One of the most impactful moments I have experienced in Argentina so far was on our fourth day in La Plata. After returning from lunch, we had the incredible opportunity to hear from two women who work as activists with the Abuelas and Madres de Plaza de Mayo. One of the women, Silvia Fontana, talked to us about the biography she wrote about her sister who was pregnant when she was disappeared in 1977. Silvia’s mother dedicated the rest of her life to finding her missing daughter and grandchild. In 2006, with the help of the Abuelas de Plaza de Mayo, Silvia’s family recovered the identity of her nephew. He became the 84th lost grandchild to be restored by the Abuelas. After her mother passed away a few years ago, Silvia explained how she now works to honor and preserve the memory of both her sister and her mother. It was so inspiring to hear from the women behind such powerful human rights organizations. Silvia came into the Commission again last week to speak with us a bit more in depth about the process of writing a biography. As she was leaving, she asked how old we were. When I told her that I am 20 years old, she teared up and said her sister was 20 when she was kidnapped and murdered.
Within our internship with the CPM, we are each working on different teams that have different areas of focus. My team is writing short biographies about people who were disappeared from Pergamino using sources we find on the internet as well as the DIPPBA archives. DIPPBA, the Dirección de Inteligencia de la Policía de la Provincia de Buenos Aires (the intelligence unit of the Buenos Aires province Police Force), operated in La Plata between 1956 and 1998. In 2001, the Comision Provincial por la Memoria (CPM) was created to preserve the DIPPBA archives, which contain hundreds of intelligence documents tracking “subversive” activity. It has been so unique to have such hands-on experience with the documents and their history. Constructing these biographies is a reminder that 30,000 is not just a number. Each number represents a person with a life, family, interests, hopes, and plans. I always think about Silvia and her family while I am working. Jorge Rafael Videla, one of the most brutal orchestrators of the “War Against Subversion,” famously said that the “disappeared” do not exist. Writing these biographies, which memorialize the lives of people whose identities were stolen, feels like a small way of helping the fight against the state terrorism which occurred in Argentina.

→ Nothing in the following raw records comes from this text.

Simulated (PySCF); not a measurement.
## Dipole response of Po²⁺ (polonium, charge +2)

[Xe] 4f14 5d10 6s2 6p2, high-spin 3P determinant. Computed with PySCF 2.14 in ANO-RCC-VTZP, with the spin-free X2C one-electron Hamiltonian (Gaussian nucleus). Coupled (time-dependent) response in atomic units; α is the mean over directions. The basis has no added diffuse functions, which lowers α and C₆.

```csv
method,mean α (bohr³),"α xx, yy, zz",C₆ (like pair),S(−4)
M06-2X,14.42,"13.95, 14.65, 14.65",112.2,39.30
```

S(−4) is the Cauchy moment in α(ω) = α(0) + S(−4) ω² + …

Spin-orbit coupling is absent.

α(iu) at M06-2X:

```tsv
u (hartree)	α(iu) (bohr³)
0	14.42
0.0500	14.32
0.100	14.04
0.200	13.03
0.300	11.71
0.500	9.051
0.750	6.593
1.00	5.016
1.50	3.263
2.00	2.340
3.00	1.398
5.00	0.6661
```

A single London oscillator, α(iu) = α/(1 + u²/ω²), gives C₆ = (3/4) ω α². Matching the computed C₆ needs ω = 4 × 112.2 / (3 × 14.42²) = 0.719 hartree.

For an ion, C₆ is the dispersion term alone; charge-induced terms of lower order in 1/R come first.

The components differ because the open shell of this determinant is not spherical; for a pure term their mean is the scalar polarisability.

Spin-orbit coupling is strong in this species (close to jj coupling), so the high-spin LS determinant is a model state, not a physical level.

When we visited Buenos Aires for the first time we went to see the Plaza de Mayo, where the Madres and Abuelas have famously held protests every Thursday at 3:30 since 1977. They were not allowed to congregate in large groups when they first began protesting, so they would walk in pairs around the Plaza wearing white handkerchiefs, or “pañuelos,” embroidered with the name of their missing child. The bricks in the Plaza are painted with large white pañuelos, forever marking the Madres’ place in Argentine history. As we were leaving the Plaza, we heard loud noises coming from the streets around the Plaza. When we walked to see what was going on, we saw a mass of people carrying flags and banners. We learned that different leftist groups coordinated a protest together. A large banner in front of the Casa Rosada, the office of the president, read “No al Pago de la Deuda Externa – Fuera el FMI” (No to foreign debt payment – IMF Get out).
The idea that multiple political groups, all with different views, could organize, coordinate, and mobilize that many people was mind blowing. We saw banners for socialist groups, anarchists, Trotskyists, center-leftists, and Marxists. As the economic situation in Argentina continues to worsen, it has been incredible to see people come together. That Saturday reminded me of the power of protest and the energy of mass mobilization. It also reminded me about the importance of place and legacy. I am so excited for the rest of our time in Argentina, and I know I will be taking many powerful lessons back to the United States with me.